Ancient human ancestor left clues to his lifestyle in his footprints

A new set of footprints at Laetoli have snagged anthropologists’ attention. They offer fascinating new clues into the lifestyle of an ancient human ancestor.

The original Laetoli footprints were left by a trio of human ancestors – most likely Australopithecus afarensis, the same species as “Lucy” – more than 3.6 million years ago. The 88-foot-long trail was discovered in Laetoli, Tanzania in 1978, and became famous for showing that Lucy and her species walked upright like modern humans.

The newly discovered set of ancient human ancestor footprints, just 160 yards away, offers even more intriguing clues about A. afarensis.

S1, the nickname anthropologists have given the ancient human ancestor who left the prints, was probably male, according to anthropologists. They can’t tell for sure based on footprints alone, they admitted.

Based on his footprints, he probably stood at about 5 feet, 5 inches tall – extremely tall for A. afarensis – and weighed about 100 pounds, and he might have been popular with the ladies because of it, the researchers said.

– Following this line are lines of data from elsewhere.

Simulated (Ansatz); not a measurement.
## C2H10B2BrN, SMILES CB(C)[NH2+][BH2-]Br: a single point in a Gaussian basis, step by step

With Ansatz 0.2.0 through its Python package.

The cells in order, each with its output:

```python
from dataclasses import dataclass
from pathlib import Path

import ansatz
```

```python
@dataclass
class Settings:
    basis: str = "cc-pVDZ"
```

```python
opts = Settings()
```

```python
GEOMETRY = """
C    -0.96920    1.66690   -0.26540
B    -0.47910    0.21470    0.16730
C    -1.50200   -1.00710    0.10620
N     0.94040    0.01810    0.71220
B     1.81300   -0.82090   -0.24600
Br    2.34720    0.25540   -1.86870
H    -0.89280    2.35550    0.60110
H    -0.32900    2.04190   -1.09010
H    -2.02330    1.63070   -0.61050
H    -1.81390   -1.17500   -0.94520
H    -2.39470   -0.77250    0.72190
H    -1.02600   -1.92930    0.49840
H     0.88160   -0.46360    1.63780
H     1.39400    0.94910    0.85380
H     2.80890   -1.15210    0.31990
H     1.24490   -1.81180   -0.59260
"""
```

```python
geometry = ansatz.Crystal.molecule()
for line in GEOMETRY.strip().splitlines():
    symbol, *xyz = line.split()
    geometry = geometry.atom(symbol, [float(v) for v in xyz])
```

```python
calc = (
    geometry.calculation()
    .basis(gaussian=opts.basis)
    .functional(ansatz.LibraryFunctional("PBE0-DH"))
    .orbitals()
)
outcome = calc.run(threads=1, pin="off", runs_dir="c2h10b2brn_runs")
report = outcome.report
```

If he was 5-foot-5, he would have towered a full 8 inches taller than his fellows who left the other footprints at the site. Lucy, the most famous A. afarensis, stood only about 3 ½ feet tall.

“Our results are consistent with considerable body size variation and, probably, degree of sexual dimorphism within a single species of bipedal hominins as early as 3.66 million years ago,” Dr. Fidelis Masao and his co-authors wrote in an analysis of their discovery.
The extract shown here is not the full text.